Description
Ready in 20 minutes, this roasted broccoli orzo has plenty of lemon, garlic, parsley, scallions and almonds. It can be served as a vegan side or main.
Ingredients
- 1 head broccoli, cut into small florets
- 2 tablespoons olive oil
- 1 teapsoon kosher salt plus more for serving
- 1/2 teaspoon black pepper plus more for serving
- 1 cup orzo
- 1 garlic clove, minced
- Juice of 1 lemon
- 1 scallion, thinly sliced
- 1/4 cup chopped parsley
- 1/4 cup roughly chopped almonds
Instructions
- Preheat the oven to 425 degrees F.
- Toss the broccoli with 1 tablespoon olive oil, 1/2 teaspoon salt and 1/4 teaspoon black pepper on a sheet pan. Spread into a single layer. Roast for 8-10 minutes. The broccoli should be bright green with only a few of the edges browned.
- While the broccoli is roasting, cook the orzo until al dente according to package instructions. Drain and rinse with cold water in a colander or strainer.
- Heat 1 tablespoon olive oil in a large skillet over medium high heat. Sauté the garlic for 30 seconds letting it get fragrant. Stir in the orzo and the lemon juice. Give the orzo a minute to absorb the juice.
- Fold in the broccoli, scallions, parsley and almonds. Season with salt and pepper to taste.
This is so delicious and simple. I’d love to have the nutritional information on your recipes. Do you provide that ever or am I overlooking it?
★★★★
I just added the nutritional information at the bottom of the recipe. So glad you enjoyed the orzo!
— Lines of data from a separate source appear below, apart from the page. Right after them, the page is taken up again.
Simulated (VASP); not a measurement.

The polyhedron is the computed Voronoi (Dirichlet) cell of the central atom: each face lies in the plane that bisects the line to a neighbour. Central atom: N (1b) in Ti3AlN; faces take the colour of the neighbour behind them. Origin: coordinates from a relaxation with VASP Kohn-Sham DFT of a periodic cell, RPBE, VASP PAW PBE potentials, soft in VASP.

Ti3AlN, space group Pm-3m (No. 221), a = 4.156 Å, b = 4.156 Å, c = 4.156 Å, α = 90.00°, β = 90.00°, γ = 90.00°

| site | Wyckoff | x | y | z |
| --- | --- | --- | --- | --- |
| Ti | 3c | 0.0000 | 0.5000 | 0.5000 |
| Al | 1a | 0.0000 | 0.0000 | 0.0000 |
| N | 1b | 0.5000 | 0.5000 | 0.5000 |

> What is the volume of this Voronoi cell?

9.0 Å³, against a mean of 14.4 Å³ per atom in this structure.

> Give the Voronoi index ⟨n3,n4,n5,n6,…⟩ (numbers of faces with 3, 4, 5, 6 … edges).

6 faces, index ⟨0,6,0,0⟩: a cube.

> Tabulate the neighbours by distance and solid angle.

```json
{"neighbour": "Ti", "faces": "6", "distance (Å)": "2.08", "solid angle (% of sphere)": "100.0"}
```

Delicious and comes together so quick and easy.
★★★★★
This is one of my weeknight faves!
★★★★★
After seeing this orzo recipe I couldn’t help but want to make it/ something like it. I unfortunately did not have any of the vegetables so subbed the broccoli for a mix of sautéed mushrooms, onions, and spinach and added rosemary instead of parsley. It was so good! My family couldn’t stop eating this recipe.